By Leslie Becker-Phelps, PhD
Emotionally close relationships are as important to psychological health as food and water are to physical health. You can survive on food with low nutrition and with little water, but you will not be as physically strong and healthy as if you were well fed and hydrated. Similarly, you can live without emotionally close relationships, but you will not be as psychologically and emotionally strong, happy, and resilient.
Emotionally intimate, healthy relationships help you feel accepted for who you are and encourage you to pursue what is important to you. They also offer you solace when life feels difficult. They affirming and also healing. They are helpful in two basic ways:
Healthy relationships offer a sense that you can rely on others. When you know you can turn to others for emotional or practical support, even the most difficult circumstances are made lighter.
If you tend to be self-reliant and are hesitant to ask for help, you may feel alone, particularly during difficult times. Some people find it helpful to remind themselves that not only would they be there for friends and family, but also they want to help because they care. Similarly, their friends and family would want to be there for them. It’s true that asking for – and accepting – help can make you feel vulnerable. However, leaning on others can also offer a sense of connection that can give you strength.
Healthy relationships offer a sense of acceptance and belonging. They are your connection to human kind. Feeling like you belong to the human race provides a sense that just as others have value despite being imperfect, you also have value despite your imperfections. You, like other people, are worthy of love. You can feel more accepting of yourself and more compassionate toward your struggles.
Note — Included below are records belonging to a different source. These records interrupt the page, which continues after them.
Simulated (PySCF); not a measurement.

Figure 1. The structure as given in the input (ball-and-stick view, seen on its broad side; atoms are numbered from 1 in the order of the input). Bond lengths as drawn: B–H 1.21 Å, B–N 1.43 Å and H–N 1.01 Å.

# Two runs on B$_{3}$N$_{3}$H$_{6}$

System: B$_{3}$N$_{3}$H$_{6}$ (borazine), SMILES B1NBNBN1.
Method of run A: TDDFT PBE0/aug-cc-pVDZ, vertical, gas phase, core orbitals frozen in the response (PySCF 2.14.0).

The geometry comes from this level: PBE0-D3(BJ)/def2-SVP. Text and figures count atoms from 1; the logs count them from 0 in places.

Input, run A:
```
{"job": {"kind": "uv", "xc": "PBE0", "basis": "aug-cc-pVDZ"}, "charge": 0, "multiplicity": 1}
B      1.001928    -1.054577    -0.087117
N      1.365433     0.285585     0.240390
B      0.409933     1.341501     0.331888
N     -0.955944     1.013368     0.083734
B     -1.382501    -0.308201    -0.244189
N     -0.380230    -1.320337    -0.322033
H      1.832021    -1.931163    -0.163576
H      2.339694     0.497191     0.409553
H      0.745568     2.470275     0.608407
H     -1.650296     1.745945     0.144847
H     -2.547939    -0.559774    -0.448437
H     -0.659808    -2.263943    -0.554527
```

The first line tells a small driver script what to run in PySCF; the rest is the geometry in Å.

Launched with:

It is not unusual for people to question their worth and fear rejection based on being flawed or inadequate. If you feel like you are inferior, this can leave you in despair. Some people find it helpful to remind themselves of others who do care – even if they aren’t “feeling the love” right at that moment. They remind themselves of how friends or family phone or text and of social outings that they’ve enjoyed. These thoughts can challenge their negative self-perceptions.
When relationships can provide you both with a sense that you can rely on others and that you are a worthy human being, you will carry a fundamental feeling of happiness. These supportive, accepting relationships can also help you to heal from emotional pain. You will find that you have the inner resources and outer support to truly follow your heart and inner inspiration on a path of your choosing.